Fever Ray
Webster Hall, NY
9/29/2009
(If you’ve never listened to The Knife, or Fever Ray, if you’ve never experienced the sheer wonder, the terror and childlike glee, that is the music they make, then this review will not be for you. Skip to the pretty pictures, poor dear.)
The live show of Fever Ray, nee Karin Dreijer Andersson, also known as the other half of I-guess-they’re-defunct Swedish electronic duo The Knife, is impossible to separate from the imagery she and her co-conspirators so cleverly crafted around her self-titled album. Fear, the animalism and savagery at the core of human nature, ritual and domesticity all come to light within the hour-and-change Karin and her band are on stage-and “come to light” is a very specific choice of words. Whereas the stage presentation of The Knife consisted of minimizing the presence of Karin and her brother Olof with front- and rear-projection video screens oft vastly overpowering the siblings, as Fever Ray Karin’s stage presence was less hidden and more augmented-with lazers and well-placed antique lamps. Granted, as the show progressed through its cycle of birth/life/death/repeat, Karin emerged from her position cloaked in shadows rarely, and the only time she was front and center was after the hellish, ecstatic death-ride of a cover of Nick Cave’s “Stranger Than Kindness”, as the gorgeous yet world-weary “When I Grow Up” slowly covered all in attendance like a cloak.

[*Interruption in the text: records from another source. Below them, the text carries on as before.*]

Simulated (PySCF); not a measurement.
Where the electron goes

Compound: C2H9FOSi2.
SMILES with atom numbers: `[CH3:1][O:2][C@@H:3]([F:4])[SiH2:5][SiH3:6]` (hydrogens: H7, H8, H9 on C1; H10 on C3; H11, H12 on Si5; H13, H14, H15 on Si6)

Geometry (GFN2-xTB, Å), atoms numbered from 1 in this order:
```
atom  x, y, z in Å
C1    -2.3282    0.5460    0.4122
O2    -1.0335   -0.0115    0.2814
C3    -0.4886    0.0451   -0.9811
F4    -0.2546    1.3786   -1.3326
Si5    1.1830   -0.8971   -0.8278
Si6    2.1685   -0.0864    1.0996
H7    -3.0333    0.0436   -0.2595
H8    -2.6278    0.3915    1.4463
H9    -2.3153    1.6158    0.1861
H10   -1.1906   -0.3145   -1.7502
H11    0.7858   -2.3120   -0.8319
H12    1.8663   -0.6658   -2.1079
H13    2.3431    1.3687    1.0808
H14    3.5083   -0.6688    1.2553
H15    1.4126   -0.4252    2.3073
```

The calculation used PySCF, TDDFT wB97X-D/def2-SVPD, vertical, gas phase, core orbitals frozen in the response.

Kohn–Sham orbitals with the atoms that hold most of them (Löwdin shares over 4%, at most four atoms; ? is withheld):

I’m pretty sure my auditory bar was set too high by comparing this show to seeing The Knife at the same venue years ago, but that show was, truth be told, the single live concert with the best sound I’ve ever experienced. It’s undoubtedly unfair to compare Karin’s solo project to her work with Olof, but it’s also, given the sonic similarities and her unique voice, an inevitability. So, during the opening “If I Had A Heart”, when Karin’s vocals were lost under the roar of the bass, it was unnerving. And exhilarating. That meant this would be a show with more of the human elements that made the Knife’s live stuff worth owning audio recordings off (see: the live “Pass This On”). And, when Karin allowed the gorgeous minimal-informed synthetics of “Dry and Dusty” to get nearly a verse ahead of her and then ran along to catch up, like a child falling several steps behind her mother, it made for that much more of a shared experience-the reason, after all, that you pay $35 to stand in a room with 14,000 others and experience what amounts to headphone music.


Not enough has ever been made of Karin’s stage presence, but, other than her giant Swedish elf of doom manning the laptop, the most impressive figure on stage was, in fact, her. Having now seen both of her musical incarnations, it’s evident that the “hands shaking like tremolo by the microphone stand in time to the music or with vocal enunciation” bit isn’t just her funnyscarymonkeygoblin character in The Knife-it’s her, it’s what she does, and it’s damn endearing.


It’s also not to bring to the show the knowledge of Karin’s previously-guarded personal life, which has leaked out in dribbles since the release of Fever Ray. So, when “When I Grow Up” emerged from the sonic backlash, the demonic evocation, the, if you will, “hell-ride” (RIP Wesley Willis) of “Stranger Than Kindness”, and so too did Karin, finally uncloaked and in full spotlight, smiling, the thought of her in her home role of mother and wife was as joyous as the song itself-in fact, I recall screaming “please just let me live here” midway through. It was utter, blissed perfection.
As the show ended, a Vashti Bunyan cover leading to a long, drawn-out and rapturous “Coconut”-only then did the magic of the night really dawn on me. It was like sand through hands, or like lazers through smoke-visible for only a second, and then gone.